How attractive are university rankings to students? Should they make a choice based purely on how renowned a university or college is? Popular opinion veers towards the right fit. If you find a course of a college that offers a programme that seems to be tailormade for you, just apply, no matter what the rank.

Rankings could be important as they play a role in a candidate’s decision to apply to a school, says Pejay Belland, director of marketing, admission and financial aid at INSEAD, considered one of the top B-schools in the world. “The main rankings in which we participate have typically been the globally recognised ones such as FT, Business Week and the Economist. It’s clear that rankings such as QS and Poets & Quants are also becoming increasingly influential and we’re very proud, for example, to be ranked number one by QS,” she says.

However, advises Belland, once students have identified their top list, they need to do more research by talking to alumni, reaching out to the school and ensuring that the school(s) they  choose really fit their needs.

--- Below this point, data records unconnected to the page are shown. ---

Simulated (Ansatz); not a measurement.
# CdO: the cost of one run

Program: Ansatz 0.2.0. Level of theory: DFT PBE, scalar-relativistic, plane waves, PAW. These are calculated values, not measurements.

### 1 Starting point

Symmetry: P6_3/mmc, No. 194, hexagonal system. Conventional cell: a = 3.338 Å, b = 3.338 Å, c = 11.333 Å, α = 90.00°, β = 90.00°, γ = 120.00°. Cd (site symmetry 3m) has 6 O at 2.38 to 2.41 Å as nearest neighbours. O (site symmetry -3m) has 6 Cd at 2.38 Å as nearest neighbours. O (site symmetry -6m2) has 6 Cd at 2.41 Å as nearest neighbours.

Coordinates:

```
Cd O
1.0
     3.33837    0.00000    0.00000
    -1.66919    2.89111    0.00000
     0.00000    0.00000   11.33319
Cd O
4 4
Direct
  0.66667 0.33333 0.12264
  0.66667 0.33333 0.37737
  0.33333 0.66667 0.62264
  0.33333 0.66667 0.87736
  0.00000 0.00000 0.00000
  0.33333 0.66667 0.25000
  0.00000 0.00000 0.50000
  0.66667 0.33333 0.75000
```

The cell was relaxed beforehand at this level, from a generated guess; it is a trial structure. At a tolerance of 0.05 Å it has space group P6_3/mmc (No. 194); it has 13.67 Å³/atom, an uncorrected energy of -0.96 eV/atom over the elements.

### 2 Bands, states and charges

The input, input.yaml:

Rankings matter most to students when they first come to seek advice, says Arjun Seth, director of EdBrand (, who leads a group of independent college admissions counsellors assisting students in identifying ‘right-fit’ colleges or universities abroad. 

Once made aware of their options and after investing  time on online research and  talking to current students, the students are open to institutions that they may not have heard of earlier, Seth adds.

The reason why many young people today want to go abroad is that they don’t have the high scores needed to get into a college in India. Also, they are attracted to the liberal arts system in the US, which allows them the freedom to explore various courses before selecting their major. Other big draws are the student life on campus with opportunities for pursuing any interest they might have; research and internship opportunities missing in India; small class sizes and the quality of teaching in the smaller colleges; prestige of the big national universities, says Seth.

His advice to them is that the right-fit matters the most. Often rankings lead the students to a wrong path in their search for right fit colleges. To get to the top rung, a B-school should have a number of accreditations such as AACSB, Equis and AMBA, which provide it an internationally recognised seal of quality. A strong alumni network across the world also enforces the reputation of the school globally, Belland adds.

On how INSEAD does it right, Belland says the diversity of the programme both in terms of student body, campus locations, and course content is clearly interesting for international students who learn about business from many different cultural perspectives not only from the faculty but also from their peers. “We’re proud to have over 80 different countries across our two intakes, with no dominant culture. This means that wherever a student studies, whether in Asia or in Europe, the experience is a truly international one,” she adds.

“I think rankings are one component that students should keep in mind when they decide on the universities, but not the only component. To some students, geography, geographical climate, proximity to home also matters,” says Anant Agarwal of edX.